The current exhibition at Ryerson Image Centre is The Way She Looks: A History of Female Gazes in African Portraiture.
Many of the 19th century portraits, especially from South Africa, were printed on something called a carte de visite, a format with which I wasn’t familiar. This terrific short video from the Art Gallery of New South Wales in Australia succinctly explains the phenomenon.
Here is an example of a carte de visite from the exhibition.
Apparently this small format, perfect for trading with friends, was enormously popular in Victorian times. Patented in Paris in 1854, the use of cartes de visite spread throughout Europe, then to the United States (especially during the Civil War), and the rest of the world, including South Africa, as shown in the Ryerson exhibit.
One thing I don’t understand yet, is how the cards were presented with no name on them to identify the subject(s) of the portrait. Perhaps it was customary to write this information by hand on the opposite side of the card?

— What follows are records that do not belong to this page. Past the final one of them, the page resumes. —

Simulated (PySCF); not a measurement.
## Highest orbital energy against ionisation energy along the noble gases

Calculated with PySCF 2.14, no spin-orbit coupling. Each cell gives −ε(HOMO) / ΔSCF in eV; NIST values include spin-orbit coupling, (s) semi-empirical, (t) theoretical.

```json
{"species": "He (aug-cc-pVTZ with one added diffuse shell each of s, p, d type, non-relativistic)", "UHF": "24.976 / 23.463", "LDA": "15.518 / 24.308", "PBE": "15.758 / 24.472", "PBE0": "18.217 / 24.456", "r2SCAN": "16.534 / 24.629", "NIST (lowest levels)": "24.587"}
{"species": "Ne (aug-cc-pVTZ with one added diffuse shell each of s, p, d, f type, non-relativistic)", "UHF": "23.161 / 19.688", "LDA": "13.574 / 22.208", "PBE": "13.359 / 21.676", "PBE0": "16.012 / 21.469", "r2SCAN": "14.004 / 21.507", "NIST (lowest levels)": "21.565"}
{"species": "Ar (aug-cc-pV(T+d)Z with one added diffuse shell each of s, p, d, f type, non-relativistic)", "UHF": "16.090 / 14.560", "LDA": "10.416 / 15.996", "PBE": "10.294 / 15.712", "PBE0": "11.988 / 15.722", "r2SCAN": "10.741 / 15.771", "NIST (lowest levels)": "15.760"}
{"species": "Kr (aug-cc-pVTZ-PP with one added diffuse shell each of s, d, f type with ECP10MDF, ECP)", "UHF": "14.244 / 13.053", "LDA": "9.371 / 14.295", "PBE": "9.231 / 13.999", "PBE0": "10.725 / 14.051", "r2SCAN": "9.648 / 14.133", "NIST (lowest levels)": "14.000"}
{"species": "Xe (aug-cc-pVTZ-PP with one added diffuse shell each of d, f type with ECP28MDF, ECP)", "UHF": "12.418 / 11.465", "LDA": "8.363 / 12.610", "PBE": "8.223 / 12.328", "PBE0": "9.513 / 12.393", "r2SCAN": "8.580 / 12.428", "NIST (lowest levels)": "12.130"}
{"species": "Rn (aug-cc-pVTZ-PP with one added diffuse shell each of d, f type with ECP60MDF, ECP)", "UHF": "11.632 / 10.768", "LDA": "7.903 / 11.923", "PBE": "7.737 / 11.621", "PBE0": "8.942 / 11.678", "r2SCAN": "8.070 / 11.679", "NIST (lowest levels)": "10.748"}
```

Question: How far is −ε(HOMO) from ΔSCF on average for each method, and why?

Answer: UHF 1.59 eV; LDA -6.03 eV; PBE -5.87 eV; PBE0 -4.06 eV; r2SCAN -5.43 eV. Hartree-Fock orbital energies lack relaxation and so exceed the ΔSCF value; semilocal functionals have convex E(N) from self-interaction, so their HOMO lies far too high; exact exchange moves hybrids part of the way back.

I’m also interested in how these portraits were commissioned. The nature of the format would imply that it’s the (wealthy?) sitters who arranged for the images to be created, for their own distribution to friends. However the “documentary,” i.e. objectifying nature of some of the portraits, taken by exclusively male photographers, implies that the images of (bare breasted) female sitters are for consumption by others.
Nadine Froneman of the University of Capetown, South Africa, has written a 2014 thesis on the topic entitled Obsessive Collecting: Curiosity of Lost Objects and Unknown Narratives, an Archive of cartes de visite (opens a 161-page PDF), at which I’d like to take a closer look.
Ryerson Image Centre is museum no. 49 in my #100museums challenge (see 100 Museums Challenge).